Most of Beethoven’s symphonies don’t play in their entirety for the length of just the first movement of Mahler’s Third, the longest symphony in the repertoire.
This sprawling, ill-defined work, one that looks backwards and forwards in the composer’s output, presents great performing problems.
The mezzo-soprano soloist has comparatively nothing to do, the ladies’ and children’s choruses even less. The monster demands an iron grip upon its unfolding to make it succeed, and on Tuesday, opening the new Birmingham International Concert Season, it found one, in the genial, musicianly and generous conducting of Ivan Fischer.
His Budapest Festival Orchestra was on impressively top form. The exultant horns at the very opening roared with grandeur, and the resulting awakening of nature unwound and uncoiled with vivid expression, not least from the full-frontal cellos and basses.
Mahler’s demanding instrumental solos were confidently delivered – what a fabulous principal trombone, and such an expressive offstage posthorn soloist.
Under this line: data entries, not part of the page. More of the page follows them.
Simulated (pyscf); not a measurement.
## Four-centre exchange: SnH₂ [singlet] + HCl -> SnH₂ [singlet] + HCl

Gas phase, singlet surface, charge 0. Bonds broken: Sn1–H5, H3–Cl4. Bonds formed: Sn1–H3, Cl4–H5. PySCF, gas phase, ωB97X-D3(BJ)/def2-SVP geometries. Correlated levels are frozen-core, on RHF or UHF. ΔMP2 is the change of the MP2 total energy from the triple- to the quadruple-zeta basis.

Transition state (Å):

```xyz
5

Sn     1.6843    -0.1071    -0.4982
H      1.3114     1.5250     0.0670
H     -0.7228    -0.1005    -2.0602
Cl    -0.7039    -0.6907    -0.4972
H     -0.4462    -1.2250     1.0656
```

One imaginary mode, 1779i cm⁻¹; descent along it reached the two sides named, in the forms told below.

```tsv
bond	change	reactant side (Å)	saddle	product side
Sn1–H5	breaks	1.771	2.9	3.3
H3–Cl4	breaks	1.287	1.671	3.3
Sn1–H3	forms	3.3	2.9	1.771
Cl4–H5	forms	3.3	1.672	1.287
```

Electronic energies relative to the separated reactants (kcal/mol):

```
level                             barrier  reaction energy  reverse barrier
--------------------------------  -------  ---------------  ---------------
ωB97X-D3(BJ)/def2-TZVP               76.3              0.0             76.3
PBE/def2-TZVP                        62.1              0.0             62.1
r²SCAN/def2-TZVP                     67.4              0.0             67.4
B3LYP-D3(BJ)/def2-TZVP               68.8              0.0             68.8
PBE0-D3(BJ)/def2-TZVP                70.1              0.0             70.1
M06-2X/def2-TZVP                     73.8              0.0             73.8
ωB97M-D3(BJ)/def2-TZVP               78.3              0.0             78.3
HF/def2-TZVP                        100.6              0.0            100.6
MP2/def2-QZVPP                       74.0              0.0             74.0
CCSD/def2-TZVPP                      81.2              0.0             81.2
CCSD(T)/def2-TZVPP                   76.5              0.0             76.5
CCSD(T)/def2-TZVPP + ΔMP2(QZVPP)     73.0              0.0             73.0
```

Yet every department made memorable contributions, and all the time the string section, constantly fussed at by Mahler’s scoring, provided a marvellous sonic backcloth to these Albrecht Durer-esque sketches.
Ladies of the CBS Chorus, and seniors from the CBS Youth Chorus were bright and clear, singing score-less, and Birgit Remmert sang with sustained warmth.
Only the visionary finale brought slight disappointment. I wish Fischer had gone the extra mile to deliver this rapturous outpouring at the slowest tempo possible, creating a Bernstein-like tension, which would have had us squirming for the ultimate release.
But he didn’t. Some ill-judged balances earlier on, and pragmatism here, meant that he didn’t know just what an amazing acoustic he had at his disposal.